Back To Black

Using optical disc as the source, replayed on the Atlantis Reference Transport, substituting the Reference DC leads for the standard umbilicals wrought a literally shocking difference in the musical presentation. The disc I was using for the first comparison was the Jordi Savall/Concert des Nations recording of the Beethoven 3rd Symphony (Beethoven Revolution, Symphonies 1 à 5, AliaVox AVSA9937, 3x SACD). The opening tuttis exploded from the speakers with a suddenness and impact that was wholly unexpected. There was a heightened sense of purpose and energy in what is already an incredibly lively and vibrant recording. The drumbeats detonated behind the orchestra, the jumps in dynamic range and instrumental density leapt into the room with an incredibly natural presence and immediacy. If you want to feel like you are in the same space as the musicians, this upgrade definitely takes you there!

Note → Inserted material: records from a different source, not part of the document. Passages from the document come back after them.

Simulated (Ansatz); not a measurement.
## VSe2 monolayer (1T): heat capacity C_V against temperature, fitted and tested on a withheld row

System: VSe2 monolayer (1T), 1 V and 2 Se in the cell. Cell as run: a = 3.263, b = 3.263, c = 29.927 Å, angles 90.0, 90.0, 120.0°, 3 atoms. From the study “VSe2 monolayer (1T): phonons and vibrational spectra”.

The drama and energy that characterizes the Savall/CdN performances was a serendipitous choice, fastening instantly on the areas where the Reference DC cables impact performance. But understanding just how and why the musical and sonic difference is so dramatic needs a little more explanation. The disc in question gets a right royal boot up the dynamic fundament – and revels in it. But that’s not all that’s going on. Break down the performance and you (perhaps not surprisingly) discover that the obvious increase in dynamic range, transparency, focus and definition is built on the basis of a significant drop in noise floor. Audiophiles and reviewers are awfully fond of talking about ‘blacker backgrounds’ and it would be easy to resort to that cliché here. However, it’s more instructive to look at the impact on a more granular level. Look past the impressive energy and musical bombast of the Eroica and what you discover is not so much ‘blacker’ space between the instruments, but more sharply defined dimensions and separation, an absence of information bleeding into the gaps. Leading edges are crisper and more explicitly defined, climbing faster AND further. The spatial clarity extends through the soundstage and out to its limits. It also extends into the instruments themselves, revealing a greater sense of dimensionality and more developed harmonics. The drums that are such an obvious feature of the Savall performances are a case in point. Impressively solid and purposeful with the standard DC cables, the Reference cables reveal their hollow volume and the texture of their skins all while giving a much greater sense of the weight and energy that’s injected with each strike. It’s more than an incidental detail. It adds intent to their musical accents and depth to their atmospheric underpinning: the rhythmic hesitations and transitions that sprinkle the third movement flow more naturally, the playing and direction more articulate: the humour in the pizzicato passages that open the fourth is more obvious and makes more sense. Those examples are significant in that they illustrate just how the Reference DC cables operate on both the obvious sonic level but also on a more subliminal musical one, adding to the engaging, communicative qualities of the system. It also reveals perhaps the most important aspect of their performance – the way it functions as the icing on a (very considerable) cake.

Finishing touch?

What the Akasa Reference DC cables bring to the party in terms of greater resolution and a lower noise floor, wider dynamic range and more explicit dynamic discrimination is undoubtedly impressively effective. However, whereas their sonic impact might be considered a no brainer, it’s real importance rests (and relies) on whether it works on a musical level. Without the structure and pattern to bind the dynamic fireworks together, without the security of a firmly defined temporal foundation, all that extra energy and dynamic contrast will serve only to pull the performance apart. The Reference DC cables rely absolutely on the structural and temporal integrity of the DAC’s processing and output. And that matters because it puts the standard DC leads in context. Run the Ref DAC with those standard leads and you will get all of the time domain and amplitude benefits that have been so widely reported and translate directly into the most engaging and natural digital replay I or many other commentators have experienced. You also get the natural tonality and harmonic development, weight and presence that the Wadax is rightly renowned for. The Reference DC leads just deliver more of the same – and very welcome it is too. They increase the DACs expressive range and sharpen its musical intent still further. But – and this is the most important point – they in no way invalidate the performance with the standard leads. The DAC and Server already set the standard for digital replay. Adding the Akasa Reference DC leads to the DAC just raise the same bar that much higher.